The primary node determines whether to flush a dirty page to the shared storage based on the following rules:
if buffer latest lsn <= oldest apply lsn
flush buffer
else
do not flush buffer
To apply the WAL records of a page up to a specified LSN, each read-only node manages the mapping between the page and the LSNs of all WAL records that are generated for the page. This mapping is stored as a LogIndex. A LogIndex is used as a hash table that can be persistently stored. When a read-only node requests a page, the read-only node traverses the LogIndex of the page to obtain the LSNs of all WAL records that need to be applied. Then, the read-only node applies the WAL records in sequence to generate the most recent version of the page.
For a specific page, more changes mean more LSNs and a longer period of time required to apply WAL records. To minimize the number of WAL records that need to be applied for each page, PolarDB provides consistent LSNs.
After all changes that are made up to the consistent LSN of a page are written to the shared storage, the page is persistently stored. The primary node sends the write LSN and consistent LSN of the page to each read-only node, and each read-only node sends the apply LSN of the page to the primary node. The read-only nodes do not need to apply the WAL records that are generated before the consistent LSN of the page. Therefore, all LSNs that are smaller than the consistent LSN can be removed from the LogIndex of the page. This reduces the number of WAL records that the read-only nodes need to apply. This also reduces the storage space that is occupied by LogIndex records.
PolarDB holds a specific state for each buffer in the memory. The state of a buffer in the memory is represented by the LSN that marks the first change to the buffer. This LSN is called the oldest LSN. The consistent LSN of a page is the smallest oldest LSN among the oldest LSNs of all buffers for the page.

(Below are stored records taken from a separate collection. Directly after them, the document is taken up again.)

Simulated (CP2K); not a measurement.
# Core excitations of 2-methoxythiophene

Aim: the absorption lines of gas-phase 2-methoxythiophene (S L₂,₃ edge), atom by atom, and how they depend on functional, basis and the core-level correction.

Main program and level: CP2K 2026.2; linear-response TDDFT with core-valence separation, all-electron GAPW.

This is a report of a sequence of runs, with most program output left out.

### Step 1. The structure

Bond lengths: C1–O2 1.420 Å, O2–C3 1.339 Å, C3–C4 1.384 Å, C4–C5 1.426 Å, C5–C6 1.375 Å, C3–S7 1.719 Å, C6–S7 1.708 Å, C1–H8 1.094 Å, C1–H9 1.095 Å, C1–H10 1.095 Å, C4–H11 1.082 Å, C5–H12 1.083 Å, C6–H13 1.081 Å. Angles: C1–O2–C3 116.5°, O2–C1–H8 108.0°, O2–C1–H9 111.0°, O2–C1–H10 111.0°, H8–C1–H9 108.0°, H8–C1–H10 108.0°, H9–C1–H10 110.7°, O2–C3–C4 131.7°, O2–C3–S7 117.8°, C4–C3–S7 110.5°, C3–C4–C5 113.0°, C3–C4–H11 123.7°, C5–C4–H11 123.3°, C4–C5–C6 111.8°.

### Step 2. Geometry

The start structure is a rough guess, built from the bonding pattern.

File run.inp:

A conventional method of obtaining the consistent LSN of a page requires the primary node to traverse the LSNs of all buffers for the page in the buffer pool. This method causes significant CPU overhead and a long traversal process. To address these issues, PolarDB uses a flush list, in which all dirty pages in the buffer pool are sorted in ascending order based on their oldest LSNs. The flush list helps you reduce the time complexity of obtaining consistent LSNs to O(1).
When a buffer is updated for the first time, the buffer is labeled as dirty. PolarDB inserts the buffer into the flush list and generates an oldest LSN for the buffer. When the buffer is flushed to the shared storage, the label is removed.
To efficiently move the consistent LSN of each page towards the head of the flush list, PolarDB runs a BGWRITER process to traverse all buffers in the flush list in chronological order and flush early buffers to the shared storage one by one. After a buffer is flushed to the shared storage, the consistent LSN is moved one position forward towards the head of the flush list. In the example shown in the preceding figure, if the buffer with an oldest LSN of 10 is flushed to the shared storage, the buffer with an oldest LSN of 30 is moved one position forward towards the head of the flush list. LSN 30 becomes the consistent LSN.
To further improve the efficiency of moving the consistent LSN of each page to the head of the flush list, PolarDB runs multiple BGWRITER processes to flush buffers in parallel. Each BGWRITER process reads a number of buffers from the flush list and flushes the buffers to the shared storage at a time.
After the flushing control mechanism is introduced, PolarDB flushes only the buffers that meet specific flush conditions to the shared storage. If a buffer is frequently updated, its latest LSN may remain larger than its oldest apply LSN. As a result, the buffer can never meet the flush conditions. This type of buffer is called hot buffers. If a page has hot buffers, the consistent LSN of the page cannot be moved towards the head of the flush list. To resolve this issue, PolarDB provides a copy buffering mechanism.
The copy buffering mechanism allows PolarDB to copy buffers that do not meet the flush conditions to a copy buffer pool. Buffers in the copy buffer pool and their latest LSNs are no longer updated. As the oldest apply LSN moves towards the head of the flush list, these buffers start to meet the flush conditions. When these buffers meet the flush conditions, PolarDB can flush them from the copy buffer pool to the shared storage.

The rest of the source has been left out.